Sen. John Walsh (D-Montana), in office for less than half a year, says he’s dropping out of the race to hold onto his seat amid a plagiarism scandal.
“I am ending my campaign so that I can focus on fulfilling the responsibility entrusted to me as your U.S. senator,” Walsh said in a statement to supporters, the Helena Independent Record reported. “You deserve someone who will always fight for Montana, and I will.”
Last month, the New York Times reported that Walsh, 53, plagiarized much of a 2007 U.S. Army College research paper. In response, editorial boards of the state’s largest papers had called for Walsh to drop out.
Walsh, the only Iraq combat veteran in the Senate, was in a tight race for re-election against Republican Rep. Steve Daines. He’d been trailing Daines in the polls, but was narrowing the gap before the Times story broke.

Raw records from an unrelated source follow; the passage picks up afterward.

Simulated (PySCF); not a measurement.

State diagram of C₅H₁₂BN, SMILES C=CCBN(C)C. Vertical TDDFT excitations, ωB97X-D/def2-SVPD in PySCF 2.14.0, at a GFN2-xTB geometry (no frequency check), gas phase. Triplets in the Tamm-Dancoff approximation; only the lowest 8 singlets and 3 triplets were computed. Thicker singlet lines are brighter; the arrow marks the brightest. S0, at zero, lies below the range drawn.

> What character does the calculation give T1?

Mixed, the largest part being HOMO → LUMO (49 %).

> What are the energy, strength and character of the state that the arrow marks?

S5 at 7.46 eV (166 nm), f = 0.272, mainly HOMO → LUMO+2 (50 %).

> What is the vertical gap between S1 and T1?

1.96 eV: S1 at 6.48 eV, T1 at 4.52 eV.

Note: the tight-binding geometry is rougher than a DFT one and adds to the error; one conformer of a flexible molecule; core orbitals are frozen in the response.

Walsh was appointed to the Senate in February by Gov. Steve Bullock, after Max Baucus vacated the seat to become U.S. ambassador to China. In June, he won a primary for the Democratic nomination for this fall.
Democrats will now have to scramble to hold a convention to nominate a replacement candidate before August 20, further damaging their chances of holding onto the seat. Montana is one of several races that could decide control of the U.S. Senate next year.
Popular Democratic former governor Brian Schweitzer has already declined to throw his hat in the ring.
"I believe in citizen government -- where citizens step up to serve then step aside for others to do the same. My deepest thanks to John Walsh for his continued service. I look forward to supporting whoever the next nominee turns out to be," he said in a statement.